Paul Condon, the Metropolitan Police Commissioner, said the service would be reshaped from eight into possibly five areas and more than 700 officers transferred from headquarters into divisions. The senior officers of the new, larger areas will be called chief constables, instead of deputy assistant commissioners.

The new title will invest the incumbents with an authority that their current positions lack, putting them on a level with chief constables of provincial forces. However, Mr Condon made it clear that he will still head the Metropolitan Police.

The 700 officers, out of a force of 27,000, will be moved to local divisions from both Scotland Yard itself and area headquarters by next April. Some of these may include displaced officers from the Special Branch, which is said to be under review following the ending of the Cold War.

Mr Condon said the service would also be looking at the divisional structure and seeking to create fewer, larger units. He said that rather than wait for the result of the Sheehy inquiry into policing, he wanted to press ahead with 'our own clear ideas'.

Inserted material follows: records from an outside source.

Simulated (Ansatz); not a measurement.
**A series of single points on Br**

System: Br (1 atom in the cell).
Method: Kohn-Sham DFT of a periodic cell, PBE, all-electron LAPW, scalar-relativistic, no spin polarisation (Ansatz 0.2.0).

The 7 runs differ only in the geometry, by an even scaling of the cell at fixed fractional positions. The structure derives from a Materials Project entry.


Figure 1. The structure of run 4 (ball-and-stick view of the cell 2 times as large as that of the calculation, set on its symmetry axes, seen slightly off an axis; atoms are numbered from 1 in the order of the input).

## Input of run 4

The moves were anticipated. They are in line with Mr Condon's policy when Chief Constable of Kent, the trend in the Metropolitan Police begun by Sir Kenneth Newman and the wishes of Kenn eth Clarke, the Home Secretary.

But last night there was a sense that the commissioner had moved earlier than anticipated. When he took over in February, he indicated a longer time scale.

Mr Condon may have been pressed into action by Mr Clarke. Last week, following the Independent's disclosures of falling detection rates, Mr Clarke said he had asked the Metropolitan Police for a report on its declining arrest rate. Despite steadily rising crime, arrests fell by 12 per cent during 1992; the number of investigations leading to charges or cautions dropped from 14 to 12 per cent of the total of recorded crime. The report concluded that the Yard's resources are stretched to the maximum and the decline is largely due to additional legislation, bureaucracy and new rules on evidence-gathering taking up the time of investigating officers.

The announcement follows a two-day meeting with senior officers held last week. Senior officers in charge of specialist squads in the Yard fought against the scale of the changes, but Mr Condon's view prevailed.

Derek Sawyer, chair of the police committee of the Association of London Authorities, said this week that the capital was facing a 'law-and-order crisis' and called on Mr Condon to shift resources from policing soft drugs, petty fraud and prostitution to burglary, street robbery and sexual assaults.